Speed up torch.narrow over multiple dimensions

I want to implement a Machine Learning model that, among other things, should learn coefficient for (Quadratic) spline functions. (B-spline - Wikipedia for reference). As a part of the forward operation the spline function is applied on the input.

For the computation value of this function I implemented the algorithm as described here:

In the initialization step I need to get values out of a tensor of coefficients according to a tensor of indices.
Since I need a range of Indices I used torch.narrow for this problem.
However my runtime is dominated by this computation, so I am searching for ways to speed it up

My current code to measure the runtime looks like this:

import torch
import time
import torch.nn.functional as F

num_weights = 31
batch_size = 24
values_size = 45 * 45
coeffs = torch.rand(num_weights)
values = torch.rand(batch_size, values_size)
interval = torch.arange(0, 1.1, 0.1)

#This is just so the snippet below works without error
index_tensor = torch.searchsorted(interval, values, right=True, side="right") + 2*torch.ones(values.size(), dtype=torch.int64)
pd = (2,2)
interval = interval.unsqueeze(0)
interval = F.pad(interval, pd, "replicate")
interval = interval.squeeze()

start = time.time()
coeff_matrix = torch.stack([torch.stack([torch.narrow(coeffs, 0, index_tensor[j][i] - 2, 3) for i in range(values_size)]) for j in range(batch_size)])
print("Time to build coeff_matrix", time.time() - start)

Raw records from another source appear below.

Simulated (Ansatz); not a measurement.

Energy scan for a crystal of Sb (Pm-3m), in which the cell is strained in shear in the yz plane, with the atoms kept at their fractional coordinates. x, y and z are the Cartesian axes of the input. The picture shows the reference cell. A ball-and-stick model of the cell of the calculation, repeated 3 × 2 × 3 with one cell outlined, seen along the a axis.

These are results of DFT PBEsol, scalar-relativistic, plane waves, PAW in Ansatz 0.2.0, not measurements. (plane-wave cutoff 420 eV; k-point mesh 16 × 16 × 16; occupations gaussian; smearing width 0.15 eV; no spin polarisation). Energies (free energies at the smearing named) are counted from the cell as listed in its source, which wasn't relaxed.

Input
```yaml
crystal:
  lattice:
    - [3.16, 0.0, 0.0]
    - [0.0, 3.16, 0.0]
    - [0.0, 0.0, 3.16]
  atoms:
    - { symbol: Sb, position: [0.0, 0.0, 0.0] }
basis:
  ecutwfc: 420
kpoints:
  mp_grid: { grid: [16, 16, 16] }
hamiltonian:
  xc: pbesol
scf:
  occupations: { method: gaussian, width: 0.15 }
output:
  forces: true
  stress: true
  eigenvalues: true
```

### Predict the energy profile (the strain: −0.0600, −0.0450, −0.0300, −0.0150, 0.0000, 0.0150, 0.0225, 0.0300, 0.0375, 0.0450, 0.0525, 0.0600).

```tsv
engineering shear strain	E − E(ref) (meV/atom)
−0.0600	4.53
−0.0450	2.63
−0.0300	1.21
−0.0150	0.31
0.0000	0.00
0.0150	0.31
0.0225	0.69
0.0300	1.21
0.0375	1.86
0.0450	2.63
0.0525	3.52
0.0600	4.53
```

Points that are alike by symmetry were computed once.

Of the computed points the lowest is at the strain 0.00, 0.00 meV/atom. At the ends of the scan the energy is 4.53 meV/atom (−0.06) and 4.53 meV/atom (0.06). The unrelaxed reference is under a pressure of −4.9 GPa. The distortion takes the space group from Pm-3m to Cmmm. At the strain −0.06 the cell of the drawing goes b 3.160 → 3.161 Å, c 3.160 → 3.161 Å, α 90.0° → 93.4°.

On my computer I get a runtime of ~0.5 seconds. Just for reference, the other operations in the evaluation amount to ~0.01 seconds
I tried to calculate the matrix first without torch.stack() in the middle, but it was slower.
So my question is, if there is a faster method to compute my coeff_matrix I thought I could usetorch.gather(),but I am unsure about how to do it.
Additionally I thought I could abuse the fact that the coefficients I want to take depend on i and j linearly, but I don’t know how.
The coefficients are also parameters in the real application, so it is important to not break the gradient.

My Idea about using torch.gather() worked out fine for me. Here is the solution I used:

bigger_coeffs = coeffs.unsqueeze(0).unsqueeze(0)

bigger_coeffs = coeffs.expand(batch_size, values_size, -1)

bigger_index_tensor = index_tensor.unsqueeze(-1).expand(index_tensor.shape[0], index_tensor.shape[1], 3)

sub = torch.tensor([2, 1, 0])

index_tensor_res = bigger_index_tensor - sub[None, None, :]

coeff_matrix = torch.gather(bigger_coeffs, 2, index_tensor_res)